Stock Focus: Clarksons, Shipping in the Spotlight

Thomas Hyde, Junior Investment Research Analyst

With the shipping industry making global headlines, we analyse Clarkson Plc, the largest UK-listed shipping services provider.

Shipping is the backbone of international trade, with the industry accounting for 80% of goods traded worldwide, according to the United Nations (UN). The largest UK-listed provider of shipping services is Clarkson Plc, trading as Clarksons, which traces its roots to 19th century London. Given recent geopolitical tensions, the company’s dominant position as a leading shipbroker warrants closer attention.

The value of global shipping
Clarksons began as a shipbroker, acting as a middleman in maritime transactions such as the chartering of vessels and sale and purchase of ships, and the facilitation of the freight derivatives trade. The company earns a commission on each deal it intermediates, creating a business model that is directly tied to the volume and value of global shipping activity.

According to Lloyd’s List, the authoritative source in global shipping, Clarksons is ranked as the world’s largest shipbroker, with approximately 1,300 employees in its Broking division. This scale is significant. Shipbroking is a fragmented industry with high barriers to entry, as success is relationship-led and requires sector-specific expertise. Unlike in equities or commodities, there are no centralised exchanges for chartering a vessel. Freight benchmarks do exist; the Baltic Exchange publishes daily indices to gauge global demand for shipping. However, individual charters require negotiations involving dozens of factors such as vessel specifications, route, and timing. This bespoke nature of contracts ensures a broker’s role in any large deal. Clarksons generates 80% of total business revenue from broking dry bulk (unpackaged cargo), oil tankers, specialised gas carriers and container ships from 64 offices around the globe.
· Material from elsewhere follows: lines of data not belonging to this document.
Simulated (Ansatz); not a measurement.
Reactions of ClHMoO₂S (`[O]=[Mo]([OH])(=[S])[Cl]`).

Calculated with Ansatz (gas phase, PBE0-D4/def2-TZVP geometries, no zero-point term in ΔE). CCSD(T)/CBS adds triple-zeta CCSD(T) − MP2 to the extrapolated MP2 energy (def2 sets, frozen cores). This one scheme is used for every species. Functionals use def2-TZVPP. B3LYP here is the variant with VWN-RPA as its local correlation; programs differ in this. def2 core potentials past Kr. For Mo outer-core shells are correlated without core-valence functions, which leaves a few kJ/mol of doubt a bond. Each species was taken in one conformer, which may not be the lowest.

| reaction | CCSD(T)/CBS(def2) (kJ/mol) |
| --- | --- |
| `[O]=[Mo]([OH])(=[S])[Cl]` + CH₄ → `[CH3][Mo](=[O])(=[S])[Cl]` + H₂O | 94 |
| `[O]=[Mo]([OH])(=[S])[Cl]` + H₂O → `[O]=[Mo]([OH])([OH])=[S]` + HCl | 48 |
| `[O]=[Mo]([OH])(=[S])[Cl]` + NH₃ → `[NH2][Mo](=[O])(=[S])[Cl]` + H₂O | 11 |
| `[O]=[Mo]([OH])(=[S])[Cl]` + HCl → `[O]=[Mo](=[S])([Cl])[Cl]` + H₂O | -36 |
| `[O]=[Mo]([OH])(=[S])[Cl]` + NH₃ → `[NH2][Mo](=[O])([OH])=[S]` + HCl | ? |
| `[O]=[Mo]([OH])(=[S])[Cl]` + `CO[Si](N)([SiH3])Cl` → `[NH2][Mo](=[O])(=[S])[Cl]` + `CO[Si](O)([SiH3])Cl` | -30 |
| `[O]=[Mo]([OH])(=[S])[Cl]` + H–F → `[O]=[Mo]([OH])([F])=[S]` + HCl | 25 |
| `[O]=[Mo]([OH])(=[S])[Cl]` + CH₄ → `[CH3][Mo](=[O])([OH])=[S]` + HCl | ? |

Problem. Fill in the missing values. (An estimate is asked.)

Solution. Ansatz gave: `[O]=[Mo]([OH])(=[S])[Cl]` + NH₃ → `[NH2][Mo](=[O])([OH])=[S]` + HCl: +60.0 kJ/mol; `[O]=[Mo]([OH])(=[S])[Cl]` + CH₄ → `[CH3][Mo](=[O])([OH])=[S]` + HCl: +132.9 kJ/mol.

Diversifcation provides strength
Beyond shipbroking, Clarksons has diversified into three other divisions. The 2015 acquisition of RS Platou ASA, a Norwegian investment bank, helped broaden the company’s Financial division which specialises in advisory services for the shipping and offshore sectors. Marine and Energy Port Services offers logistic services including customs clearance, offshore helicopter operations and terminal handling for the marine industry. Finally, Research produces proprietary market intelligence and data analytics used by the shipping industry and financial services companies. Andi Case, Clarksons’ CEO, described the Research division as an attempt to become the ‘Bloomberg of Global Shipbroking’ by providing a data analytics platform that is so deeply embedded in client workflows it becomes indispensable. This diversified business model can help offset weakness in the shipbroking market. In Clarksons’ 2025 financial year, geopolitical uncertainty, particularly around US trade policy, slowed deal activity in the first half of the year which meaningfully picked back up in the second half. As a result, shipbroking operating profit fell from £122.6m to £93.9m. At the same time, Clarksons’ Financial division delivered a record year, as operating profit increased from £5.2m to £12.9m, driven by an active capital markets environment. Research also grew its operating profit from £9.5m to £10.6m, as it benefitted from the recurring revenue of its subscription model.

How does geopolitics affect shipping?
Geopolitics cuts both ways for Clarksons, as the uncertainty caused by crisis and conflict slows decision making but also creates opportunities. As demonstrated above, shifting tariff regimes, as well as sanctions (e.g., Russia and Venezuela) can cause shipowners and those chartering their ships to pause during times of uncertainty, reducing broking volumes. On the other hand, disruption can reshape trade flows in ways that are beneficial for Clarksons’ Shipbroking division. Attacks in the Red Sea have forced carriers to reroute shipping via the Cape of Good Hope rather than the Suez Canal. This has led to a c.65% drop in Red Sea traffic, according to Clarksons. These longer voyages require more ships, tightening supply and driving up freight rates which, in turn, increases the commissions earned on charters.

The impact of the Iran War
The ongoing Iranian conflict has added further uncertainty to the region’s shipping lanes. At the time of writing, the price to charter a Very Large Crude Carrier (VLCC) from the Persian Gulf to Singapore cost 3.75x the standard reference rate, according to rival shipbroker Fearnleys. Higher freight costs typically translate to higher commissions for shipbrokers like Clarksons.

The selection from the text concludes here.